China raised its benchmark interest rates on Thursday for the sixth time this year, in the latest in a series of tightening steps to contain inflation and prevent the world's fourth-largest economy from overheating.

However, it also lowered the rate for sight deposits, in a move to encourage savers to keep their cash locked up for longer periods, rather than having it readily available to shift into assets such as shares or property.

The People's Bank of China increased one-year benchmark deposit rates by 27 basis points to 4.14 percent, and lifted the one-year lending rate by 18 basis points to 7.47 percent.

This move is to help prevent the rapidly expanding economy from boiling over and sectoral price rises from turning into conspicuous inflation, the central bank said in a statement.

China is battling inflation of 6.9 percent, an 11-year high, which until now has been driven by soaring food prices but has shown worrying signs of spilling over to the broader economy.

Earlier this month China's top leaders announced they would shift to a tight monetary policy from what they called a decade-long prudent stance to prevent the economy from overheating and keep inflation under control.

The rate hikes are not surprising to me given the government's repeated vows, said Pan Jiang, head of research at Franklin Templeton Sealand Fund Management Co. in Shanghai. This has been factored into the stock market, but the property sector will take another hit.

The central bank's previous rate rise was on September 14. It has also raised reserve requirements 10 times this year to a record high and has imposed strict lending quotas on commercial banks to check credit growth.

At the same time as raising one-year deposit and lending rates, the central bank cut sight deposits on Thursday by 9 basis points to 0.72 percent.

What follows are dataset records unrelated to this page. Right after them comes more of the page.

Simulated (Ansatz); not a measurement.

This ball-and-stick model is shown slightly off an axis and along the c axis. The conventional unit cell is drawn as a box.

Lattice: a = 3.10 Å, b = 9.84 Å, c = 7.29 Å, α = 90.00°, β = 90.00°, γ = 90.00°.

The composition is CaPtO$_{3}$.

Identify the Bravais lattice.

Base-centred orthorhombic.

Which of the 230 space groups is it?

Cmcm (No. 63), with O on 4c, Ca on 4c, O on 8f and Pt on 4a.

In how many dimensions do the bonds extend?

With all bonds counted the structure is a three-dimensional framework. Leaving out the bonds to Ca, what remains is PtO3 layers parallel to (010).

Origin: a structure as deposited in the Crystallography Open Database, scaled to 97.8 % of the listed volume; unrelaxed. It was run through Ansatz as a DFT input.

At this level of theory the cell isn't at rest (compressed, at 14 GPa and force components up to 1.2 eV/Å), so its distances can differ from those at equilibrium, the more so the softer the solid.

People want to keep money in liquid forms, so they (the authorities) want to reverse that and pull money back into time deposits, said Paul Cavey, an economist at Macquarie in Hong Kong. If they're able to reverse that, it can have a cooling effect on asset prices in China.

Some analysts have said China would be reluctant to raise rates when the United States was in a cutting phase, lest it attract inflows of hot money that Beijing has been trying to discourage with capital controls.

China's one-year yuan deposit rate now stands at 4.14 percent, a whisker below the U.S. benchmark federal funds rate at 4.25 percent, and market forecasts point to more easing from the Federal Reserve while China moves in the opposite direction.